Sunday, August 10, 2008

Redefining Success

It’s interesting that helping students at the Writing Center has turned out to be one of the most useful tools in my own development as a writer and my experience this week was no exception.

A Sports Psychology teacher (I know, right? That’s a real thing?) assigned her students to write a paper on their definition of success, what goes into becoming a successful athlete, and how these characteristics can lead to success in life outside of sports. Almost every paper that I looked over talked about the importance of setting goals.

These young athletes discussed the value of motivating yourself by setting attainable goals, by constantly reminding yourself what these goals are so that you can never let yourself get off track, and by putting in the practice and hard work necessary to reach these goals. That, most of the students agreed, is what true success is. Not winning the big game. Not getting drafted into the NFL. Not becoming the most well respected and famous athlete around. Success means setting goals that you could conceivably reach and then reaching them.

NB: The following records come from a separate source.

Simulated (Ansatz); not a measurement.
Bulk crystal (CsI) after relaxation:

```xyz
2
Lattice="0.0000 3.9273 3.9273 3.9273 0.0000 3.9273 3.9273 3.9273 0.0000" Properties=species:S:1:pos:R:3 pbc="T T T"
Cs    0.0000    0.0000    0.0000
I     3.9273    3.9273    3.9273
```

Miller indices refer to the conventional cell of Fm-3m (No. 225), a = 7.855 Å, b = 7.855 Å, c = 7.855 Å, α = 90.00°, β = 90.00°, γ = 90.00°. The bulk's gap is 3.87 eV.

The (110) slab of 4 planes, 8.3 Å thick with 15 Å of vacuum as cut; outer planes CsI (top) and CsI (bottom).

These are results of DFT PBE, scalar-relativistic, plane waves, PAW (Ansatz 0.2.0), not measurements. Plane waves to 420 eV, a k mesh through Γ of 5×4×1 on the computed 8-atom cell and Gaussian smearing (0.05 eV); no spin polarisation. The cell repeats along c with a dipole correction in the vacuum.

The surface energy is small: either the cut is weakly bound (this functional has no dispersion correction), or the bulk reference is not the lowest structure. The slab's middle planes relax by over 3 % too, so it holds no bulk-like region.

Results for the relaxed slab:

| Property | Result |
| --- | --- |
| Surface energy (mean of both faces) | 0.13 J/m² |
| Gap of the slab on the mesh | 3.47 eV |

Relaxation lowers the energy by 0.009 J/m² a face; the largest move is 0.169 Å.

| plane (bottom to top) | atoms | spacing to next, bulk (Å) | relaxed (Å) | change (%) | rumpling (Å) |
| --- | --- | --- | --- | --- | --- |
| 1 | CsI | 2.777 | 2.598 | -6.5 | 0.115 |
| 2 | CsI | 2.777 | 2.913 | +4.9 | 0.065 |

The same is true of writing. I think a lot of us, when we first started thinking we could translate this obsession with writing into becoming a “writer,” had this image of becoming the next Stephen King or J. D. Salinger or whoever, being rich and famous and world renowned for our brilliance and wit. Or perhaps your image of success has always been making it onto a bestseller list or someday making it into the canon.

If you haven’t already realized this, I have to break some possibly painful news to you. Those are not realistic goals. There’s a good chance you will never achieve any of them, just like most of the young athletes (all of them?) that I worked with this week at the Writing Center will not become the next Tiger Woods. And even if you do reach these goals, it’s probably based as much (and perhaps even more) on luck as it is skill. But that doesn’t mean you can’t be a successful writer, it just means you may have to redefine your definition of success.

I set small writing goals for myself every month and while I do have a running hope that the things I write will get published, my actual goals are simply to write, to revise, and to submit. At the beginning of each month, I consider all of my other engagements and responsibilities for that month and I set them against what projects I’m currently working on or what I would like to work on. This way I come up with a goal that will push me just enough, but no harder than I can comfortably go. I don’t believe in setting goals that are ridiculously high because even if I get a lot done that month, I end the month feeling down because I didn’t reach my goals.

I usually meet each goal by the end of the month because I’ve set goals that are appropriate for me for that specific month and also, because I know that if I don’t meet the goals, I’ll feel like a failure. Sure, I’ll get right back into it the next month, but there’ll be a moment when I have to face the fact that I didn’t succeed and it’s discouraging. So I push myself that extra bit to avoid that end of the month slump. But if I do meet those goals, even though nobody else really cares and even though it doesn’t mean anything in the bigger picture, I feel like I succeeded (and it feels damn good!).